It may be time to add 'novelist' to the list of professions under threat from super-smart computer software, because a short story authored by artificial intelligence has made it through to the latter stages of a literary competition in Japan. It didn't scoop the top prize, but it's not a bad effort for a beginner.
The AI software isn't self-aware enough to think up and submit its own work though (not yet, anyway) – the short-form novel was written with the help of a team of researchers from the Future University Hakodate in Japan. Human beings selected certain words and phrases to be used, and set up an overall framework for the story, before letting the software come up with the text itself.
One of two submissions from the university made it through the first round of the Nikkei Shinichi Hoshi Literary Award ceremony – perhaps the entry's title, which translates as The Day A Computer Writes A Novel, should have been enough to tip the judges off – but the competition is unique in that it openly accepts entries from non-human writers (Shinichi Hoshi himself was a science-fiction author).
Of 1,450 or so novels accepted this year, 11 were written with the involvement of AI programs, the Japan News reports. The four-stage screening process is kept secret but judges aren't told in advance which submissions are written by actual people and which have robot authors behind them.
Science-fiction novelist Satoshi Hase, who was involved in the competition, said the AI book was "well-structured", but had "some problems" as well, including the quality of the character descriptions.
"So far, AI programs have often been used to solve problems that have answers, such as Go and shogi," said Hitoshi Matsubara, who led the team of researchers from Future University Hakodate. "In the future, I'd like to expand AI's potential [so it resembles] human creativity."

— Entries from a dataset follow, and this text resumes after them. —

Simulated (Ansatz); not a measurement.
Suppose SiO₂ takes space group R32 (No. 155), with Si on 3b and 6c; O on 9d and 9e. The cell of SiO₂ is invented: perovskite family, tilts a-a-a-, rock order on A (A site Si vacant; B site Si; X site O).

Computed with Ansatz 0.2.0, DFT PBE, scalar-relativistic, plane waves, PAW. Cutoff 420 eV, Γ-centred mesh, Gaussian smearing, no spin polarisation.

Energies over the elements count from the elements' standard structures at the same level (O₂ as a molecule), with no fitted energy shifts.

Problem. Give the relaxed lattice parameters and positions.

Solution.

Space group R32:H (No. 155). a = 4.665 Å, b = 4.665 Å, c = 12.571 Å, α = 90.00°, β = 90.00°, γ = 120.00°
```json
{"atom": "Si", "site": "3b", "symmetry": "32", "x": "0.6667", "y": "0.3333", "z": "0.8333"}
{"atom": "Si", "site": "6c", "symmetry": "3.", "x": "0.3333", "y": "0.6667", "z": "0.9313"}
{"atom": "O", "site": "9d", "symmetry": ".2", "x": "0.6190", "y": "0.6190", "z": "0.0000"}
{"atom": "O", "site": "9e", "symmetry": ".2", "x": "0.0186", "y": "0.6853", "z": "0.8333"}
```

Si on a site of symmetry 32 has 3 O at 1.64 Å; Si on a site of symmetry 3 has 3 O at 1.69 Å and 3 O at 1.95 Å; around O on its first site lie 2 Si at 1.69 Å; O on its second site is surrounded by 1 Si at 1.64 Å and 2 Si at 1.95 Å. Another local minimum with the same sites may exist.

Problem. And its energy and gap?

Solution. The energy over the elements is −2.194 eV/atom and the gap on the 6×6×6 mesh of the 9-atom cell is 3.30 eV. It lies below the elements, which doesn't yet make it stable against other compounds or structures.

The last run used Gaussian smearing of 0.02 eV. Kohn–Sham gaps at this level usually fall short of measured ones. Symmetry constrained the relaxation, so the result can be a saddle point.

Creativity is hard to emulate inside a computer, but it's surely only a matter of time before AI programs have the intelligence and the data to be able to do a passable job: automated software is already responsible for writing certain financial and sports reports where the key facts can be arranged in a straightforward template.
Political speeches are another target for up-and-coming robot writers, as they tend to follow a familiar pattern, with repeated phrases and topics.
As is usually the case, the database the AI has to work with is crucial – as long as there's enough data to draw upon (4,000 speeches were used for the latest research), then today's AI software is clever enough to produce its own variations on a theme.